On Tue, 10 Aug 2021 at 14:51, Stefan Dösinger stefan@codeweavers.com wrote:
Am 10.08.2021 um 15:09 schrieb Henri Verbeet hverbeet@gmail.com: For the "left" part of "top-left"; we don't flip the x-axis, but we still want to make sure we get the convention Direct3D applications expect.
My head is flipping upside down every time I think too much about coordinate systems, but I think that's wrong. We aren't rotating everything by 180 degrees around z - we're flipping around the x axis, swapping front and back. As evidence, we have to adjust the winding order based on yflip.

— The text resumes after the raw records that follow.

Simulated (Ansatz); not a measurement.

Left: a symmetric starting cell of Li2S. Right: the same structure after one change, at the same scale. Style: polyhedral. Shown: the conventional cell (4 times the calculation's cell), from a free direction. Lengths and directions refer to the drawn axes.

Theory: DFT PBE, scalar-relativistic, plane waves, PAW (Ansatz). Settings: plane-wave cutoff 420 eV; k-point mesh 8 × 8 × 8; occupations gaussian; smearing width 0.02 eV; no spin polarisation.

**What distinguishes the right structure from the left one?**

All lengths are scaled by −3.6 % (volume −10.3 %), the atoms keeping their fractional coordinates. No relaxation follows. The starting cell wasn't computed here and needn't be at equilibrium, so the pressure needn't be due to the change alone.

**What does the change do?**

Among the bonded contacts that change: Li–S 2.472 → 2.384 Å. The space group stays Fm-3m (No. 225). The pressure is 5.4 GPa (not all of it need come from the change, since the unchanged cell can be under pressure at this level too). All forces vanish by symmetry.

If you twist a clock in such a way that it now runs counterclockwise and 6 is at the top and 12 at the bottom, then 9 will still be on the left and 3 on the right. Or like a mirror on the floor you are standing on. Your left and right will be alright, but suddenly your up and down are flipped and the watch will still run counterclockwise in the reflection. In the situation you are thinking of (6 top, 12 bottom, 3 left, 9 right) the clock still runs clockwise.
Am I missing something? I am sure that even if my thinking is right I've got some part of the explanation wrong...
I don't think it's quite that complicated, but it probably helps to conceptually separate the half-pixel offset from the filling-convention offset. I.e., there are two translations involved (only considering d3d9 and the x-axis for now):
- We translate by 1/2 pixel to the right to account for pre-d3d10 pixel centres. - We translate by ε to the left, so that a triangle covering the right half of a pixel from top to bottom exactly through the pixel centre ends up generating a fragment for that pixel, and a triangle covering the left half of that pixel doesn't.
The total translation is then (1/2 - ε) to the right, independent of anything we do to the y-axis. Without WINED3D_PIXEL_CENTER_INTEGER the 1/2 pixel offset goes away, and we end up with just -ε. Now if we can detect that the OpenGL implementation already uses the Direct3D filling convention, we can instead simply use 1/2 as offset with WINED3D_PIXEL_CENTER_INTEGER, and 0 without.